The district says due to a $38-million mid-year cut by the state, the school busing program will shut down in the spring. That could leave 35,000 students, including 13,000 kids with special needs, without a ride.

District leaders do not agree with the cuts. They say they're constitutionally required to provide transportation to desegregate schools.

"The superintendent and the Board of Education tomorrow will immediately file a lawsuit that supports our students in schools and act aggressively to halt the devastating cuts," said LAUSD Superintendent John Deasy.

Those cuts are automatically triggered because state leaders' original budget projections came in about a billion dollars short, causing so-called "trigger cuts."

"You can't provide money you don't have. And that's really the point here: You either cut or you tax, there's no third way," said Gov. Jerry Brown.

Community college students will likely see their tuition increase $10 a unit.

About $100 million will be cut from the University of California and California State University systems.

Republicans insist tax increases aren't the solution.

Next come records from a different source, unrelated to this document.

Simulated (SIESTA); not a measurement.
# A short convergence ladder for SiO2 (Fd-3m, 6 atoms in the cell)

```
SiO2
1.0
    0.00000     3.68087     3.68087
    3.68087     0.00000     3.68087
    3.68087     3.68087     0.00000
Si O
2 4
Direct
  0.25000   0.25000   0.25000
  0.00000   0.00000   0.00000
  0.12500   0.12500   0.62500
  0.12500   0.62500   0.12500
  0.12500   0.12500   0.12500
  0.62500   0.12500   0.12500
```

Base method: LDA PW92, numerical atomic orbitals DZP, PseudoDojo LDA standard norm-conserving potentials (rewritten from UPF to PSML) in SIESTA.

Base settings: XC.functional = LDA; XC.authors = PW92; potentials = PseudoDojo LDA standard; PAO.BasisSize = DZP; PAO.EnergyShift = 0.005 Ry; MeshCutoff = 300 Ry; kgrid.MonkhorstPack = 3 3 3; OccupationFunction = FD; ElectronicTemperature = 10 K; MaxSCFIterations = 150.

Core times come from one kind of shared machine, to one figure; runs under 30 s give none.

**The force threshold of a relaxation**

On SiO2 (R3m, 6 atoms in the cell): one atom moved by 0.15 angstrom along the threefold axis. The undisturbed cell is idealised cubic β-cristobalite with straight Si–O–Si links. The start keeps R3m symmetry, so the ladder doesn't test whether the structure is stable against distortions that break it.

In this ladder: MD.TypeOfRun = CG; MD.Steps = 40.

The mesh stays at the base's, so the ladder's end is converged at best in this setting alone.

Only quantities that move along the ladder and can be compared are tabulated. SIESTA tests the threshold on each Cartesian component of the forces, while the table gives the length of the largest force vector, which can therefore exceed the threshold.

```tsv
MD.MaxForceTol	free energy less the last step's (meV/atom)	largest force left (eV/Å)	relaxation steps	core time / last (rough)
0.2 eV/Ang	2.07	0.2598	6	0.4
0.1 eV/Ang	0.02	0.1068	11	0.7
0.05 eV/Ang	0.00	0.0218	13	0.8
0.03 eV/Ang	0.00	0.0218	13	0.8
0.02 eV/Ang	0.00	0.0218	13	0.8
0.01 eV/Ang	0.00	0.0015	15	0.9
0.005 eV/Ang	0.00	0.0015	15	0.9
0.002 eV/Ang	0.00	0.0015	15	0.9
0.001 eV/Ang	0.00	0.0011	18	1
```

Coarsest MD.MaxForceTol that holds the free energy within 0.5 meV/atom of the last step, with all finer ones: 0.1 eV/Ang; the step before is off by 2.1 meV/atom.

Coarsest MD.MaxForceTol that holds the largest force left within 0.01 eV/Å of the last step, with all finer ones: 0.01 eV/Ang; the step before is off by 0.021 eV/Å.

"We have proven yet again and again that those tax increases were not needed to balance the budget," said Assembly Budget Vice-Chairman Jim Nielsen (R-Gerber).

"It's affecting us deeply and our kids are the ones who suffer," said Belmont High SAGE Academy Principal Felipe Caceres.

"If we don't educate them properly and get them the right information that they need, the correct information, and the outlets that they need, what's going to happen to our society?" said B.J. Gillis, a teaching assistant at Belmont High School.